Everyone in the comments has fun linking this to their favorite hobbyhorses. Here's mine talking about a cool idea for a legal system I was thinking about.

Great story everyone. But one question, is this actually true?


Some Xsocial users are linking the company's demise to private equity:

Quote https://x.com/windcomecalling/status/1790889866844422528

while this is a very funny idea, the reality is much more depressing: they made like $2 billion in revenue that year. the loss from endless shrimp was basically a rounding error—the thing that actually bankrupted them was private equity

Hmm.

Quote https://x.com/edzitron/status/1790493687572754654

Their ceo is a lawyer-MBA and they were bought by a Thailand-based private equity group that makes most of its money selling canned seafood, and they've been downsizing the company consistently since Thai Union Group took control in 2020

They also launched an insane permanent all you can eat shrimp deal that killed revenue. Thai Union basically ran the company into the ground.

Seems like the private equity group is deliberately running the company into the ground, and using the unlimited deal as a cover story. Another case of corporate greed destroying a profitable company and generally being evil.

Great story. But one question, is this actually true?


This analysis is another interesting angle on it, quote https://x.com/cunha_tristan/status/1791807133886861317

Golden Gate bought Red Lobster for 2.1 billion, and then sold off a bunch of real estate for almost that much. Although at one point they actually bought back a little bit of it, which is weird.

But then after selling the real estate, they sold the restaurant business to new investors. They sold the initial 25% of it for over $500 million.

Which seems to show that the real estate and the restaurant businesses were more valuable split up than together. It seems like the restaurants owning their real estate was dragging down the value of the real estate, it was worth much more split off. Which would make sense if the restaurants were poorly run, that business was being subsidized by the real estate portfolio.

The land was more valuable than the company. Private equity bought the company to sell the land to someone who could make more money with it.

This is.... Georgism???

Great story. But one question, is this actually true?


I honestly don't know.

Here's a 2015 article showing Golden Gate Capital made the transaction the last tweet is talking about:

Golden Gate Capital, which bought Red Lobster from Darden Restaurants Inc. for $2.1 billion, and then sold that real estate to VEREIT for $1.5 billion, has now agreed to acquire $204 million of Red Lobster real estate back from the firm.

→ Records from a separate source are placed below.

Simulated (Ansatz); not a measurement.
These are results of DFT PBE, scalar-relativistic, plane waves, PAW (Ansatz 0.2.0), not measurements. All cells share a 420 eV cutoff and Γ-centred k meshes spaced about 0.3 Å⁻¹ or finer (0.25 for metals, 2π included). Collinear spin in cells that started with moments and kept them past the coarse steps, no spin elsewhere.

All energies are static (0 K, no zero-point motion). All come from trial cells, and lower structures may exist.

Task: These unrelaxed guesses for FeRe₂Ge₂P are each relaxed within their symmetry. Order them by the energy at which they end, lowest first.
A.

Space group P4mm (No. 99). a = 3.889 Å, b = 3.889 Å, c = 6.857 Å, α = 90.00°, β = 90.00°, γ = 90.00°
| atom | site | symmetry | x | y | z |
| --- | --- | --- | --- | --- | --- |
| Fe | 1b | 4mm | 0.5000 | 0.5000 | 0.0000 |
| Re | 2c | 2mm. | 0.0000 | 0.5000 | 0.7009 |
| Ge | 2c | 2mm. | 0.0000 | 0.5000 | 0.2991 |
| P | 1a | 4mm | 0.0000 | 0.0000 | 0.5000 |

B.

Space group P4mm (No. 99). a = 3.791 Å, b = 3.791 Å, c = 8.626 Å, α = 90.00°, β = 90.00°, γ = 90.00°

The narrative seems plausible and would be an interesting twist. But perhaps it's too good of a story.

Does anyone have more source/knowledge of this kind of corporate dealing? Is private equity delivering the Georgist promise?

Good summary of the competing narratives.

My take... What's with all the talking points about how it's somehow evil to buy a company and then sell it for parts? Why shouldn't an owner be able to buy a failing restaurant, sell the real estate, and then let the restaurant fail? Or more, accurately, if I buy something I should be able to do what I want with it.

Is Red Lobster such a valuable institution that owners must be forced to prop it up with infusions of capital? You know, for the good of society.

We need more zombie corporations going under, and less hand-wringing when they do. Failing companies failing is the engine of creative destruction, and therefore growth.

I think people haven't fully grappled with the implications of Evolution. And maybe don't understand how capitalism works. I barely do either.

Here are some talking points I see:

Why shouldn't an owner be able to buy a failing restaurant, sell the real estate, and then let the restaurant fail?

There's the inconvenience of being reorganized. All the employees on the healthcare plan, who've moved across the country for this job for their family, who've put effort and sweat every day to make the company better (and other such sympathetic narratives), are suddenly shuffled into the labour market without their consent.

Particularly when the company is on net-profitable. A narrative that this perfectly fine business that's meeting people's needs is deemed "unvaluable" by corporate spreadsheets and then gutted to make room for some high-end fancy business. Rich people are willing to pay more than poor people, and now this veers into gentrification arguments.

if I buy something I should be able to do what I want with it

There's also aesthetic quality to this.

Buying a rare painting from a private collector and then burning it is legal and unimpeachable, and yet I still feel there is something lost, an aesthetic duty to the commons. Memories, sentimental memories lost to the wind. Perhaps less so with a property like Red Lobster.

Buying a rare painting from a private collector and then burning it is legal and unimpeachable

In the UK there is a system for protecting beautiful old houses, fully or partially. You are permitted to do whatever you like with a ‘listed’ house provided that you don’t damage the listed parts of the building. So you can knock down and rebuild the back of the building but you can’t damage the Georgian facade, for example.

There are occasional shenanigans but in general the system seems to work quite well, and strikes a good balance between ownership rights and protecting the public heritage. I wouldn’t be surprised if there were similar systems for notable works of art.

The united States has such deed restrictions as well, and changes require historical society approval.

This sucks when there is a roof leak, and directly contributes to why historical buildings rot away.

I can't speak for the US, but I haven't heard of such cases in the UK. Obviously old buildings can get damp, but I've never heard of somebody not being able to repair their house because it's listed. Might cost a bit more, but listed houses are usually expensive and owned by richish people in the first place.